So if the compiler is only doing stupid-simple scanning of the replacement-field, looking for a delimiter, it would have to keep track of double-quote pairs too, and that means it has to handle more escape sequences, etc. (it may well have to anyway, depending on how the WG decides to specify the processing logic, but I was trying to keep it very dumb/lazy parsing)
That same scanning is what a brain needs to do. So, definitely, it needs to be KISSed into not needing a second look. An "introducer-parameters" replacement field would have been easier to deal with, since its "found introducer, now match what follows against a simple pattern until some space". I'm not sure how the double-quotes would be an issue, but it sounds like you're trying to just copy Python.
But anyway, I thought it would be better to try to keep to the existing C++ format-string syntax as much as possible. I think that's what users would expect?
Sure, I suppose now that the paint has finished drying. I've gotten used to whatever is already in-place, which really means anything now.

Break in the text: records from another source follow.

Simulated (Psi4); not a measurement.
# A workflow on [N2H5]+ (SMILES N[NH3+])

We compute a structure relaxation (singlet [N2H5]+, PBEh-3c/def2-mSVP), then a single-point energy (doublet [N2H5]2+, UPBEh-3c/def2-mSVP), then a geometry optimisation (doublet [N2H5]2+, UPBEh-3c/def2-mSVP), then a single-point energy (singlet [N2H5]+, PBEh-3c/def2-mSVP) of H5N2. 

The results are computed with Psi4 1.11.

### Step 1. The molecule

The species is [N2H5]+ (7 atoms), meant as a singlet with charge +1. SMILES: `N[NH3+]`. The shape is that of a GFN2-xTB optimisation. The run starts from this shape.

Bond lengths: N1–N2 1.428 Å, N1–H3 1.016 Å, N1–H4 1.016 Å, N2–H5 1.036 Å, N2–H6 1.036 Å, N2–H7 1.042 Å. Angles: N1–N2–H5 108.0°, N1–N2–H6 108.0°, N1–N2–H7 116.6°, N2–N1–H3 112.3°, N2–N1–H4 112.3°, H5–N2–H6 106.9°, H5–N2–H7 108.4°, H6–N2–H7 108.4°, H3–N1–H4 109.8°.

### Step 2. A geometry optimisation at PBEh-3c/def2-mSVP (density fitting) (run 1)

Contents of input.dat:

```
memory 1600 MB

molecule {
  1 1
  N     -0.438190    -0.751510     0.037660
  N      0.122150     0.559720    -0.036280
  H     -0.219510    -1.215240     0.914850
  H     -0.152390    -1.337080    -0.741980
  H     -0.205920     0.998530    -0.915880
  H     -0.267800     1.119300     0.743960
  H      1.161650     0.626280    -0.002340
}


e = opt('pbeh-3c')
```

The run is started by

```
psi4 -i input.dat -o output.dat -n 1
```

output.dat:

What I would like out of something like this: No new framework or runtime coupling. No new syntax that performs allocations. Just syntax-only WYSIWYG, and the translation of WYS to WYG is just an exercise in rearranging symbols. I was thinking of something along the lines of infixes between literal fragments, since this would work well with a simple preprocessor (token-pasting aside). OTOH, large applications that handle text for presentation with format strings do so parametrically, (format strings with numbered arguments in different places depending on locale) so this would be more of a thing for small project readability.
It also helps if it doesn't look itself like a regular expression. Not that the status-quo has this problem per-se, they still don't read well with find & replace (each "{" has to be escaped, but who uses regex anyway?).